But would it?
I mean would a rose by any other name really smell as sweet?
I agree with Anne Shirley; she says, “I don’t believe a rose would be as nice if it was called a thistle or a skunk cabbage.”
Is there anything more Victorian than roses and lace? I know that might apply equally to Medieval ladies or the Renaissance. As David Austin puts it: “The history of the rose stretches back to the dawn of civilization–and beyond–and man’s fascination with this flower has continued to the present day.”
But the Victorians really loved roses, they painted them, printed them, stitched them and photographed them, they wore them, and grew them and wrote about them. Just look at the pages of Victoria magazine, roses, roses and more roses.
Seeking Rosy inspiration
Every Victorian house of any pretensions whatsoever must include a rose garden. The fictional house of Hamilton Hill in Helen’s Summer is no exception. This meant research. Actually I was looking for information on Victorian gardens generally and fell so in love with the old varieties of roses that the research didn’t go much further.

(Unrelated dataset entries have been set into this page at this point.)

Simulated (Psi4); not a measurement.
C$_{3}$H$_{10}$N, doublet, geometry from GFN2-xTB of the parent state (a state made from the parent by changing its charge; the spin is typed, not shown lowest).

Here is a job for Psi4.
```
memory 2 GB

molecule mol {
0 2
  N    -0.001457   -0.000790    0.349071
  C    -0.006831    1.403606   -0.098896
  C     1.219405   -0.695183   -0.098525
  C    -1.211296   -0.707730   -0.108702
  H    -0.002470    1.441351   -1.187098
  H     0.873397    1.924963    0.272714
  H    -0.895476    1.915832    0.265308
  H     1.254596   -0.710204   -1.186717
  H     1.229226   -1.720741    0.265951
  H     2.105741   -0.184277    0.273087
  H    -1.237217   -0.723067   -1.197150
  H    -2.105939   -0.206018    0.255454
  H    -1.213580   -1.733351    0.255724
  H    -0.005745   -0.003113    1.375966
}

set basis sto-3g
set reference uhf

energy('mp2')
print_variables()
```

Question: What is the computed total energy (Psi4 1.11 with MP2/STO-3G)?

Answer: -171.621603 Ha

I was surprised to see during editing how little mention is made of the actual roses other than some of the most delightful names and varieties, but just looking at the sumptuous photos in these books put me in the right frame of mind for writing summer scenes. I could almost hear the insects buzzing and feel the warm rays of the sun as I entered Helen’s world, experiencing the novelty and beauty of it just as she did. The gardens of a wealthy family’s summer house is a far cry from her Manhattan print shop.
The best part about research is the unexpected places it takes you.
My favourite book was this little gem: Through the Rose Arbour by Rosemary Houseman.
It is full of information on the history of roses and how to grow them but it is much more than that. It is a memoir and a love story about Rosemary’s gradual discovery of gardening and roses that took her around the world and led her to open a rose nursery. I checked it out to use as a reference but found it so engaging I couldn’t put it down.